This town twinning arrangement is possible because of a $100,000 grant awarded to the IES by the European Union Commission in honor of the E.U.’s 50th anniversary.
A more subtle reason for including Elios Proni in a twinning agreement is somewhat anecdotal. About eight years ago, Holst-Warhaft was completing an English translation of a prominent 20th century Greek poet and writer Nikos Kavvadias. She was also looking for money to fund the Modern Greek program at Cornell. When the Cephallonian community of New York found out about the translation, they assured Holst-Warhaft that the island of Cephallonia would provide the program with the necessary funding.
A year later, Yerasimos Metaxas, the mayor of the island, came to Cornell and handed a $100,000 to then-president Hunter R. Rawlings III.
“This is for modern Greek at Cornell,” he said.
Closely linked to the twinning venture, IES plans to conduct “The E.U. and U” business seminars, which will aim to educate local businesses and small value-added enterprises about opportunities to do business with the countries of the E.U.
Catherine Perkins, an administrative assistant in IES, said that the planned seminars were well received by Ithaca’s Chamber of Commerce. She added that there are already a number of local enterprises that do business with Greece. In addition to bringing in these entrepreneurs to speak at the seminars, the IES will use teleconferencing technology to communicate with experts in Cephallonia, emphasizing tourism and the wine-making industry.
According to Perkins, Cephallonia is a leader in white wine production. The island’s celebrated wine is available for sale in Ithaca.
Perkins further suggested that the IES will work specially with the students at The Johnson Graduate School of Management.
“Whether it’s providing speakers or research material, [The Johnson School] is one of Cornell’s great strengths and we really should be building on that,” she said.
Business professionals, educators, and community leaders with an interest in Cephallonia will be selected to embark on a ten-day mayoral visit and educational tour of Cephallonia, where they will visit Ithaca’s new ‘sister city’ of Elios Proni, meet local government officials and other community leaders and tour regional businesses.

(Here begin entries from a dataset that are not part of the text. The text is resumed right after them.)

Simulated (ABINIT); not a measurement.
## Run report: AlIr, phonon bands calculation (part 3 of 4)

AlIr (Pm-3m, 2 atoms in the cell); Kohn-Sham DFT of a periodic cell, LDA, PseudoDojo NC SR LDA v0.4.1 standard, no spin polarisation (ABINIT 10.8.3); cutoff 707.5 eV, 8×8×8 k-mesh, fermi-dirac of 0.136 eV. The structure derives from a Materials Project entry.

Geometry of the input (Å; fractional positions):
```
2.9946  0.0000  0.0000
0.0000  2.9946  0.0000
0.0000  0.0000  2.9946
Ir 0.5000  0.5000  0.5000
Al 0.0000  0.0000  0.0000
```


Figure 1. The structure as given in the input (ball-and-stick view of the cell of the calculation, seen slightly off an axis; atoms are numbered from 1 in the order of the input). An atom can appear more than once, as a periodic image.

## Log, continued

Additionally, a part of the E.U. grant will be used to fund IES’ comprehensive K-12 outreach program, which is designed to inspire local students to understand and appreciate the European Union. The “E.U. Curriculum Grant Contest” is one of the noteworthy initiatives.
IES will encourage teachers from Upstate New York schools to develop curriculum materials focusing on the politics, the history and the culture of the European Union. Selected educators will be awarded $1,125 to implement the most promising programs.
IES had already received one such proposal from a teacher at an elementary school. It has to do with the music and, according to Perkins, “it’s really really interesting.”
“The [proposals] from middle schools and lower tend to be about more general topics that can be taught cross-curriculum. They might be looking at a language or a culture; they won’t be going into specific E.U. details,” said Perkins.
Furthermore, the youngest students will have a chance to experience the rich culture of the European Union without leaving their classrooms. A traveling “treasure chest,” which includes educational materials about Europe’s art, music, history and even archaeological artifacts is readily available for use by elementary and middle school teachers.
The “Europe Day Poster Contest” will let youngsters explore their artistic talents while drawing upon the theme of the recently unveiled European Anniversary logo, “Together.”
Winners will be announced during the Europe Day 2007 celebration on May 9th, which will take place on the Ithaca Commons. Cephallonia tour participants will also be revealed on that day.
Much like the businessmen and the educators, local students will interact electronically with their counterparts, Cephallonia’s children, by sharing their experiences and finding out what it’s like to live in Greece.
In conjunction with Cornell Middle Eastern and Mediterranean Music Ensembles, the Cornell Hellenic Student Association will help foster excitement by conducting workshops on topics ranging from Greek music and dance to Greek democracy and alphabet.
Even though a number of “Getting to Know Europe” projects are in their early stages of development, IES’ initiative to make good use of the grant has been well-received by the Cornell community.
David Wippman, vice provost for International Relations, said that the grant will “provide an excellent opportunity to advance the outreach and international mission of Cornell University by enlightening local residents about the important work of the E.U., the rich cultural history of Europe and the abundant U.S.-E.U. business and investment opportunities.”